If we were to measure prejudice under the Hines standard, Vansickel would indeed be able to demonstrate prejudice. Defense counsel had placed an asterisk next to Juror Franks's name and the trial court was persuaded that he would have challenged Franks if he had been aware of the remaining challenges. However, Hines was decided in 1981 prior to the Supreme Court's decision in Strickland v. Washington, 466 U.S. 668 (1984).
Strickland held that to establish prejudice, a habeas petitioner must demonstrate "a reasonable probability that, but for counsel's unprofessional errors, the result of the proceedings would have been different. A reasonable probability is a probability sufficient to undermine confidence in the outcome." Strickland, 466 U.S. at 694. We also consider whether "the result of the proceedings was fundamentally unfair or unreliable." Lockhart v. Fretwell, 506 U.S. 364, 368 (1993).

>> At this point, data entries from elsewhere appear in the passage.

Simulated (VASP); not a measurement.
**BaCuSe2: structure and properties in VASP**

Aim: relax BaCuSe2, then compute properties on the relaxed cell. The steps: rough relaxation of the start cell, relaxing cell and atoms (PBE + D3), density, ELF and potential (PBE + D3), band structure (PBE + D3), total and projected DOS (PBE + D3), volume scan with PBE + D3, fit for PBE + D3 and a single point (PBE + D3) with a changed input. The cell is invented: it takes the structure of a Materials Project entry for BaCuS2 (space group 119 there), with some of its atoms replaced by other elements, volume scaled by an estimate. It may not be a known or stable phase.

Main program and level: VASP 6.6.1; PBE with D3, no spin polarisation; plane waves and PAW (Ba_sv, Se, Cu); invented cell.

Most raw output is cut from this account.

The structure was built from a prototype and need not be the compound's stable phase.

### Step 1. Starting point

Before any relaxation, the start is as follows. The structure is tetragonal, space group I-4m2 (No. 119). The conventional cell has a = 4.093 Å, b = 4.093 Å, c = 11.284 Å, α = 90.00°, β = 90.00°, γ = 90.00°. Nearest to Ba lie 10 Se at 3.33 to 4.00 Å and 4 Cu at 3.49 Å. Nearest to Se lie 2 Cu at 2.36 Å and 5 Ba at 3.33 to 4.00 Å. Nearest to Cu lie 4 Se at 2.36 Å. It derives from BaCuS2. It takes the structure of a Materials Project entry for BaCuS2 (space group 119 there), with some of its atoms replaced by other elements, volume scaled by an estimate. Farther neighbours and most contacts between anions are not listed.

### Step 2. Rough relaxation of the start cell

Vansickel has not demonstrated that if he had been allowed to use additional peremptories to strike Juror Franks or to attempt to put two other persons from the jury pool on the jury, the outcome of his case would have been different. The evidence against Vansickel was overwhelming. He was found at the murder scene with the murder weapon in his hand. He admitted to his former girlfriend that he had shot Howard. In the letters he wrote in jail, he stated that he fabricated the story about Dan. Further, at trial he conceded that he had, in fact, shot Howard. There is no "reasonable probability that, but for counsel's unprofessional errors, the result of the proceedings would have been different." Strickland, 466 U.S. at 694.
This analysis is similar to the prejudice analysis applied by the California Appellate Court. The appellate court applied the "miscarriage of justice" standard and concluded that it was not reasonably probable that Vansickel would have received a more favorable result if there had been no error. In light of the entire record and the overwhelming evidence against Vansickel, the error did not result in a miscarriage of justice.
In sum, Vansickel failed to demonstrate that the denial of peremptory challenges "had a substantial and injurious effect or influence in determining the jury's verdict." Brecht, 507 U.S. at 608.
D. Automatic Reversal
We distinguish this case from our recent opinions holding that erroneous denial of a peremptory challenge requires automatic reversal. See Martinez-Salazar, 146 F.3d 653; United States v. Annigoni, 96 F.3d 1132 (9th Cir. 1996). Both Martinez-Salazar and Annigoni are direct federal appeal cases in which the defendants timely objected in the district court to the erroneous limitation of their peremptory challenges.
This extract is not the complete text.